Sunday morning, I was alone in the car, driving to pick up kids for church, when the radio station started playing sections of “The Messiah.”
From time-to-time, people have asked me about singing that marvelous piece of music – every time, I smile and reply that other than a few bars of music inserted into a Christmas cantata or singing to a recording, I have never been in a choir of voices praising God through the “Hallelujah Chorus” or “I Know That My Redeemer Liveth.” But, I know nearly every part of the work.
You see, I played the violin as a member of orchestras for so many performances of “The Messiah” that I cannot recall them all.

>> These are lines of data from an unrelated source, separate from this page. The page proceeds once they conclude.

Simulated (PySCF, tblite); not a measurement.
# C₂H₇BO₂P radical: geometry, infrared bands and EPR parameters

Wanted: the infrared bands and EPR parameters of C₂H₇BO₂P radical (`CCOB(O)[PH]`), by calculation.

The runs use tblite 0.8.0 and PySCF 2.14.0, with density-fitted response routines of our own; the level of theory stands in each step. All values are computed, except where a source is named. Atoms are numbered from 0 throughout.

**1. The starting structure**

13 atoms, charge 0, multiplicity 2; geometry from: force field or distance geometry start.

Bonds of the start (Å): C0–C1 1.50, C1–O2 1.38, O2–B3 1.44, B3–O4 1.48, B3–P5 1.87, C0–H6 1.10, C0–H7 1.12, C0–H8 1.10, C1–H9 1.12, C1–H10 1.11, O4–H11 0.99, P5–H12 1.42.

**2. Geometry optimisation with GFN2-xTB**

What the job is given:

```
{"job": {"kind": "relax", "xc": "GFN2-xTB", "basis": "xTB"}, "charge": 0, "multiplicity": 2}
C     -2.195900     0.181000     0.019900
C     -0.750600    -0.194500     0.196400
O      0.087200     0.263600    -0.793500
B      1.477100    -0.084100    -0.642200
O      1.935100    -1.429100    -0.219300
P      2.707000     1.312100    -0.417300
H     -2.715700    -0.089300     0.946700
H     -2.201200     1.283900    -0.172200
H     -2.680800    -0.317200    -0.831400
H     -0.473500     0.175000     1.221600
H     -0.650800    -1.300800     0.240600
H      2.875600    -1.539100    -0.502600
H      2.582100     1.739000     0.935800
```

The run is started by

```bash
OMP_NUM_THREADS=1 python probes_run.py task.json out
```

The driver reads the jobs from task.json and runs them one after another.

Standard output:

When I hear “The Messiah,” my ears are tuned to the first and second violin sections playing those amazing passages in “For Unto us a Child is Born” and “Comfort Ye, My People” and “The Trumpet Shall Sound” and many, many other songs. As I listen, I can hear the play between the string and the woodwind sections. I love identifying both the active and the pastoral passages. I treasure the power of emotion brought about by fingers and bows dancing across four strings, tense over a wooden box.
I asked my college “stand mate,” Kathy, if she also listened for the violins when she heard “The Messiah.” She said that she did but went on to note that because she often played tympani after we graduated from college, that she now hears the tympani.
Fascinating. I love the melodies and harmonies of “The Messiah,” I know nearly all of the words, but I most often listen for the violins. It isn’t pride, it is familiarity.
I have played first and second violin, but I love listening for the second violins, the underdogs of the violins.
What if the second violin section never showed up? We would miss so many complex passages where string sections play against one another, the beauty of counter-balance. The powerful music of violins playing in unison would be cut by fifty percent, making those passages sound weak and thin. We would never hear the melody in passages where the second violins take the lead and the first violins go wandering about in the upper ranges.
Ever feel like a “second fiddle”? Never, ever forget that second violins make beautiful music. They are critical to the sound of the orchestra.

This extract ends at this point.